Western intelligence agencies are investigating a cyberattack by unidentified hackers that disrupted high-speed satellite internet access in Ukraine coinciding with the Russian invasion, according to three people with direct knowledge of the incident.
Analysts from the United States National Security Agency, ANSSI, the French government cybersecurity organization, and Ukrainian intelligence services are assessing whether the remote sabotage of an Internet service provider’s service by satellite was the work of Russian state-backed hackers preparing the battlefield by attempting to break communications.
The digital blitz on the satellite service began on February 24 between 5 a.m. and 9 a.m., just as Russian forces began entering and firing missiles, hitting major Ukrainian cities, including the capital, Kiev.
The consequences are still under investigation, but satellite modems belonging to tens of thousands of customers in Europe have been taken offline, according to an official from the American telecommunications company Viasat, owner of the network concerned.
The hackers disabled the modems that communicate with Viasat’s KA-SAT satellite, which provides Internet access to certain customers in Europe, including Ukraine. More than two weeks later, some remain offline, resellers said Reuters.
What appears to be one of the most significant wartime cyberattacks publicly revealed to date has attracted the interest of Western intelligence services, as Viasat acts as a defense contractor for the United States and several allies.
Public contracts examined by Reuters show that KA-SAT provided internet connectivity to Ukrainian military and police units.
Pablo Breuer, a former technologist with the US Special Operations Command, or SOCOM, said the removal of satellite internet connectivity could cripple Ukraine’s ability to fight Russian forces.
“Traditional terrestrial radios only reach so far. If you’re using modern smart systems, smart weapons, trying to do combined arms maneuvers, then you have to rely on those satellites,” Breuer said.
The Russian Embassy in Washington did not immediately return a message seeking comment.
Moscow has repeatedly dismissed allegations of involvement in cyberattacks.
Russian soldiers have besieged Ukrainian towns in what the Kremlin describes as a “denazification” operation that has been denounced by the West as an unprovoked assault and has led to harsh sanctions against Moscow as punishment.
Viasat said in a statement that the disruption to customers in Ukraine and elsewhere was triggered by a “deliberate, isolated and external cyber event,” but has yet to provide a detailed, public explanation of what happened.
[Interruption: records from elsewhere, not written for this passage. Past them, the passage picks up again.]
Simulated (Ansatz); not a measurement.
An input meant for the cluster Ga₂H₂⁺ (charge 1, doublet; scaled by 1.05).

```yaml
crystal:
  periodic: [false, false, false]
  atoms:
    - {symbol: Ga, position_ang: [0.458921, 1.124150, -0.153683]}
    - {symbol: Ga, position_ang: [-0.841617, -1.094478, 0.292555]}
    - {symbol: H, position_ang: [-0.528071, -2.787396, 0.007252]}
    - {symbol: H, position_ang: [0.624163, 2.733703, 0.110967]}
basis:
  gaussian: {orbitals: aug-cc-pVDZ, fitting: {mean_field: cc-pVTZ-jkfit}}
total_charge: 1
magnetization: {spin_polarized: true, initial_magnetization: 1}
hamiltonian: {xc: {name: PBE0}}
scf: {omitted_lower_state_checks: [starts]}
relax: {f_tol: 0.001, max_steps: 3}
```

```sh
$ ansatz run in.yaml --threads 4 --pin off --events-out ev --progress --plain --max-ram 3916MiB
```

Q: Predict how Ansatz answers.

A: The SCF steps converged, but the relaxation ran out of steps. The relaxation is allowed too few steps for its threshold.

“The network has stabilized and we are restoring service and activating endpoints as quickly as possible,” spokesman Chris Phillips said in an email, adding that the company is prioritizing “critical infrastructure and help humanitarian”.
The affected modems seemed completely inoperative, according to Jaroslav Stritecky, who heads Czech telecommunications company INTV.
Normally, he said, the SurfBeam 2 Curved Modems’ four status lights would indicate whether they were connected to the Internet. After the attack, the lights of the devices manufactured by Viasat did not turn on at all.
The Viasat manager said a misconfiguration in the satellite network’s “management section” allowed hackers to remotely access modems, knocking them offline.
He said most of the affected devices would need to be reprogrammed either by a technician on site or at a repair depot and some would need to be replaced.
The Viasat manager was not explicit about what the “management section” of the network was referring to and declined to provide further details.
KA-SAT and its associated ground stations, which Viasat bought last year from European company Eutelsat, are still operated by a subsidiary of Eutelsat.
Eutelsat referred the questions to Viasat.
Viasat has hired US cybersecurity firm Mandiant, which specializes in tracking state-sponsored hackers, to investigate the intrusion, according to two people familiar with the matter.
Spokespeople for the NSA, ANSSI and Mandiant declined to comment.
Viasat said government customers who purchased services directly from the company were unaffected by the disruption.
The KA-SAT network is however operated by a third party, which in turn contracts out the service through various distributors.
Over the past few years, Ukraine’s military and security services have purchased several different communications systems that operate on Viasat’s network, according to contracts published on ProZorro, a Ukrainian transparency platform.
A message seeking comment from the Ukrainian military was not immediately returned.
Some Internet distributors are still waiting to replace their devices.
Stritecky, the Czech telecommunications executive, said he did not blame Viasat.
He recalled coming into work the morning of the invasion and seeing a monitor showing regional satellite coverage in the Czech Republic, neighboring Slovakia and Ukraine, all in red.
“It was immediately clear what happened,” he said.